Brand-Rex, the leading data networking solutions provider, hosted customers and local community representatives at the official opening ceremony for the new R&D laboratory and Customer Experience Centre in Glenrothes, Scotland. Guest of Honour was Sir David Murray Chairman of Murray Capital.
Martin Hanchard, CEO Brand-Rex said:” We are delighted to welcome so many good friends of Brand-Rex to the official opening ceremony of what represents a significant investment in the future of the company. The new facilities not only demonstrate our continued commitment to basic research and innovation but also the faith we place in a highly qualified and creative engineering team here in Glenrothes.
“We operate in a fast evolving and extremely competitive global market place that demands constant innovation in new enabling technologies. With this investment and additional investments planned in our High Performance Laboratories in Leigh, Manchester we are further extending our ability to meet the needs of our customers today and into the future wherever the internet of things may take us.”
Kennedy Miller, technology and ecology manager, guided attendees through the company’s outstanding commitment to the environment highlighting the company’s carbon neutral status and the introduction of a range of carbon neutral products. Brand-Rex is set to meet its target of 25% carbon reduction during 2015.

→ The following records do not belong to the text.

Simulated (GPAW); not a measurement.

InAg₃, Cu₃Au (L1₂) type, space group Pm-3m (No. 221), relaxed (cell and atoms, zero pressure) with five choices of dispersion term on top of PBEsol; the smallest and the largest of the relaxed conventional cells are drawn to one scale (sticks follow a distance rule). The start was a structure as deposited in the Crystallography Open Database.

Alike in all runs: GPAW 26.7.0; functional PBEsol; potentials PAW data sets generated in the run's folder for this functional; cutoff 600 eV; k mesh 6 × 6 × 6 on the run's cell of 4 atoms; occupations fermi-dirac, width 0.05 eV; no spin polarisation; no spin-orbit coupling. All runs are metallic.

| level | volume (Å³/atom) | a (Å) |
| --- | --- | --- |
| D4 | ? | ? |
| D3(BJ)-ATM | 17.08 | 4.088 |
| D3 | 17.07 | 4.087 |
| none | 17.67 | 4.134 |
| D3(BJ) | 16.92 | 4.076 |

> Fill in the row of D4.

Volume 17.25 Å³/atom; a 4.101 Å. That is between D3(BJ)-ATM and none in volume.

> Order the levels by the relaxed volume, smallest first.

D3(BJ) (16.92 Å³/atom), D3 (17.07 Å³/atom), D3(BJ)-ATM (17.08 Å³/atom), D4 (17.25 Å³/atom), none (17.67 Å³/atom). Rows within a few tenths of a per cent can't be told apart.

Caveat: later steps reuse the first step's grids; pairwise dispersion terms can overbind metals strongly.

Miller explained that sustainability is not only about social responsibility, it’s a profitable activity. “A £300k investment has resulted in £1million of cost savings over three years,” he said, “and of course the cost savings recur each year.” Miller also mentioned a number of large projects secured for which the company’s ecological credentials had been a key deciding factor.
Technical marketing manager, Eddie McGinley, explained the company’s R&D roadmap including new products for 40 Gigabit/s, 100 Gigabit/s and 400 Gigabit/s applications. He explained the need for constant R&D and new higher speed products to meet the datacentre and enterprise markets’ requirements to handle an exponentially growing amount of data transmission.
Brand-Rex chief administration officer George Hannides gave the local flavour by outlining the company’s involvement in the local community supporting youth activities, schools and local charities. He also announced that Brand-Rex would be increasing its local support by 25 per cent in the following year.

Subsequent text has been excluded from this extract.